Heading Home is an 3rd person adventure game where you play as the head of otherwise broken robot, crashed on a foreign planet.

Left all alone, you have to explore the planet and use gadgets to find your way home again.

                Engine: Unreal Engine 4
Production Time: 5 Weeks
                   Team: 3 Designers
                              6 Artists

Heading Home is an 3rd person adventure game where you play as the head of otherwise broken robot, crashed on a foreign planet.
Left all alone, you have to explore the planet and use gadgets to find your way home again.

                Engine: Unreal Engine 4
Production Time: 5 Weeks
                   Team: 3 Designers
                              6 Artists


  • The player should utilize the environment and their ingenuity to progress forward.
  •  Let the environment be the conduit for the narrative and give the player a sense of adventure.

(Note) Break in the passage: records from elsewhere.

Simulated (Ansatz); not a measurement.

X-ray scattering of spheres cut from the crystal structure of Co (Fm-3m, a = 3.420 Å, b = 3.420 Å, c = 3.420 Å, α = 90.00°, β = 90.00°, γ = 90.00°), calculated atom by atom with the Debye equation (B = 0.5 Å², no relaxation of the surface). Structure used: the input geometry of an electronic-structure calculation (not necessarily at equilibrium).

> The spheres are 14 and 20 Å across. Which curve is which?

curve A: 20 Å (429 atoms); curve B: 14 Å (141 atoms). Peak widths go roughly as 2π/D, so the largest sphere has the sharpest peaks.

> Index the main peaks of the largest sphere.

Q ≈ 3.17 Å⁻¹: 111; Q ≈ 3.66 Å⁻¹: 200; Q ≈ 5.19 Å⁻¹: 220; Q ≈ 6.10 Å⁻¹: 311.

Project manager & scripter. As the project manager, my time was split up between management and development, which meant a lot of responsibility. To fit into that role, early on I started prototyping the game’s core mechanics and later took on smaller features and functioned as the link between artists and designers, solving any technical issues we faced and assisted the team in any way I could.


Early on in the development we decided that the player should interact with the environment as means for progressing forward. We also decided that the character would be solely a head, thus jumping and shooting projectiles would be its main capabilities. So, the question wasn’t so much of “how”, but “what” would the player shoot? To figure out what would be most suitable, I made several prototypes.


Since mechanics and environment were supposed to go hand in hand, we first considered that the player themselves would be able to modify it.

That lead me to start working on a prototype that would manipulate an area, in this case make everything bouncy.

The idea was to give the player the ability to make themselves and other objects bounce around, in essence moving them around and giving the player a potentially very entertaining mechanic to explore and traverse with.

One of the earliest prototypes of the bounce pad, affecting a area and physics objects.

The final version of the bounce pad.

The prototype showed promise in the way that the player bounced off the surface according to the surfaces normal vector. This aspect of the prototype was kept since it fulfilled the objective of utilizing the environment to traverse. Eventually the area of effect was removed aswell as moving physics objects since it wasn’t a reliable way to solve any potential puzzles.

The final result of this mechanic became what we called “bounce pads”. A gadget that stuck to walls, projecting a force field that would bounce the player in the opposite direction.


The magnet started out as our new attempt of manipulating the environment. It consisted of two parts, one being a tether, the other being the magnet itself. The tether was the anchor point to where the magnet would pull itself and any physics object it was stuck to.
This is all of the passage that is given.